[GLLUG] Postfix or Exim?

Matt Graham danceswithcrows at usa.net
Thu Jan 11 16:26:30 EST 2007


On Thursday 11 January 2007 14:22, after a long battle with technology, 
Ian Fitzpatrick wrote:
> wondering what people's thoughts are on Postfix vs. Exim.  I've used
> both, but only on testing or home systems.

> 1.  Stable and secure
> 2.  Plays nice with dovecot
> 3.  Ease of administration (initial configuration not withstanding)

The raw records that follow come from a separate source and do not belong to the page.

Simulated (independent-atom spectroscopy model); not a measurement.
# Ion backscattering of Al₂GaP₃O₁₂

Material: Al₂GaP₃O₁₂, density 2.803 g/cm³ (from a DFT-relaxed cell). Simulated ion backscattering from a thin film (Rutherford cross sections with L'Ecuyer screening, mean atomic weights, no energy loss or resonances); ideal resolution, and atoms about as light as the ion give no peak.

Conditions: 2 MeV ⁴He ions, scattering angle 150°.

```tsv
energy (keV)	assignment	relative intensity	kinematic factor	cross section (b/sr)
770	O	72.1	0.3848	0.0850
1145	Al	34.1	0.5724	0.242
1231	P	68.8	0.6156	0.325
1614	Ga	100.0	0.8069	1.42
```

I have exim+spamassassin running for a small business.  Postfix was 
easier to configure, but exim appears to be a lot more flexible in 
terms of the things you can do.  It should be possible to have exim 
deliver mail to ~/maildir/ instead of /var/mail/$USER with a simple 
directive that's published in the README that comes with exim.  I don't 
remember how you do that with Postfix.

> 5.  Marketability:  This is a bad reason to pick technology I know,
> but I am kind of curious which of these are most widely deployed

qmail may be more widely deployed than postfix or exim, actually.  Not 
sure though, just saying based on what the non-work mail provider I use 
uses and the mail/webhosting place that we were forced to use for a 
while uses.

> I read some comparison articles on the two MTAs, but
> it usually seems like it's a wash.  What might tip you in favor of
> one versus the other?

Sane error messages in the logfiles, reasonably easy/automated stats 
collection, minimal screwing around needed once it's set up, and a 
config file that doesn't look like an explosion in an EBCDIC factory.  
That's just me though.


Scott Harrison wrote in another message that showed up while I was 
already writing this one:
> http://yro.slashdot.org/article.pl?sid=06/12/01/1425221&tid=187 

I'd say that ain't enforceable, but I pity the poor people who might 
have to test that in court.  Damn stupid lawyers/judges.

> I would also wonder about the business economics in terms of 
> maintaining an e-mail server at 100% over the long-run given the 
> vagaries of spam, etc. 

IME, if you have a reasonably competent tech in house, you'd be *better 
off* having mail on a Linux/*BSD box in the server rack.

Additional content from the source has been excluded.